Post from Professor in Training and Physio-Prof have gotten me thinking about academic evaluation procedures. The discussion about who got hired and subsequent success makes me consider one of the difficult issues in academic hiring. You want to hire people who will be successful. But, most of the time, you don't know what success will look like. So you use proxy measures; some of which are blindingly unfair. For example, the institution that a person attended could be due to brilliance or it could be due to location, connections or a number of other factors.
The same thing is true of obtaining funding. This issue seems to be the major hurdle for success as a junior academic. I seem to have no trouble with publishing papers but I have had a series of miserable failures when applying for fellowships. I was never sure why success in one domain translated into abject failure in another. Or maybe I just never understood the CIHR criteria to fund students?
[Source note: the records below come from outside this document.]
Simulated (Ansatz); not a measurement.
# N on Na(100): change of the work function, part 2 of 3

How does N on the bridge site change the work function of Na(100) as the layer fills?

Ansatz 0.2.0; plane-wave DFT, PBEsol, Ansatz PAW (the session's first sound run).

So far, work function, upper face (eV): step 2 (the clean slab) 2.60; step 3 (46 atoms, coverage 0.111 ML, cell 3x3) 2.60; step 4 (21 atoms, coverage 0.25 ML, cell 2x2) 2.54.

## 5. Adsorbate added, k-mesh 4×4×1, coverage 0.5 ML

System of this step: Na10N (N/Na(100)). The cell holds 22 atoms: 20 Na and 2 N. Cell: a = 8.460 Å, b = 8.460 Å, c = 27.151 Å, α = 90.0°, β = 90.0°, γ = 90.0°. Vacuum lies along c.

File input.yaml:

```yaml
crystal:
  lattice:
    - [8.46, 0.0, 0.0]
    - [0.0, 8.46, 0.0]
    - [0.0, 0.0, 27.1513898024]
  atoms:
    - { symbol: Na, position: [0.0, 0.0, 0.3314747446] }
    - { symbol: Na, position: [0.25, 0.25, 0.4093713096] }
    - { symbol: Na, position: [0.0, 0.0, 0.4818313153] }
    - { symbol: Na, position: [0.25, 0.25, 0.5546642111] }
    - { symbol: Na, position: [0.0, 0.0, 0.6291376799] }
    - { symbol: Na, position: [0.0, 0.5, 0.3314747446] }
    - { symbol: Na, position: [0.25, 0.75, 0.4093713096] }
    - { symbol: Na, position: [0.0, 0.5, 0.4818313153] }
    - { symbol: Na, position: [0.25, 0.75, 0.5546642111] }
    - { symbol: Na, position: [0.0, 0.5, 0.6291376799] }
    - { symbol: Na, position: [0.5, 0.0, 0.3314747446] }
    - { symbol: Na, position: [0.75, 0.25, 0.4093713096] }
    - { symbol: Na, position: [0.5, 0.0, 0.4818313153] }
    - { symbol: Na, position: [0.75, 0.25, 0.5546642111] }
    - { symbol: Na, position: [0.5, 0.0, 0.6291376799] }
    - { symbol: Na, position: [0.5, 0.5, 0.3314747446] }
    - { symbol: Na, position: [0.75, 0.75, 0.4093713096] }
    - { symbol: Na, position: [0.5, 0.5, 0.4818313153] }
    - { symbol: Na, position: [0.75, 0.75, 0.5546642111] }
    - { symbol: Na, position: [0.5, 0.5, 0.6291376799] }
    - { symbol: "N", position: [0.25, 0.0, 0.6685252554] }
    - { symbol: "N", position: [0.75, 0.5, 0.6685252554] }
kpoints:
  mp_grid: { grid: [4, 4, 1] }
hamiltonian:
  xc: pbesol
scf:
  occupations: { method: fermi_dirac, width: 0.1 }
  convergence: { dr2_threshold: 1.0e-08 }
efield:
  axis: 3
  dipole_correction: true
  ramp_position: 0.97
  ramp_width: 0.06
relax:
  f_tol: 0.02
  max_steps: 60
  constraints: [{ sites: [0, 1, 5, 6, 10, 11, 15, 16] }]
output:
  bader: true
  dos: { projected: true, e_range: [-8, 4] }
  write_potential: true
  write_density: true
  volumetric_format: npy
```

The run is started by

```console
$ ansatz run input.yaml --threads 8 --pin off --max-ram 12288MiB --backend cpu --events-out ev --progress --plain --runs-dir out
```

But if the measure of success of a fellowship is productivity then it is odd that I never obtained one as many of my peers who were easily offered several choices had far less success at producing research. In this sense, I find the academy more difficult to succeed in than my old career as as statistician. Back then, poor prognostic signs could be overcome with hard work, smart ideas and a lot of success. People stopped caring what your alma mater was once you become highly success.
In academics, failing to get a fellowship is a reason not to promote somebody further. So once you have one thing go wrong it is much harder to get back into the pipeline. These days I have half given up on a career path and mostly stick around doing cool research. I like what I do and that is rare enough that I have kind of stopped caring about the whole "career management" issues.
But it strikes me as a sub-optimal system in a lot of ways . . .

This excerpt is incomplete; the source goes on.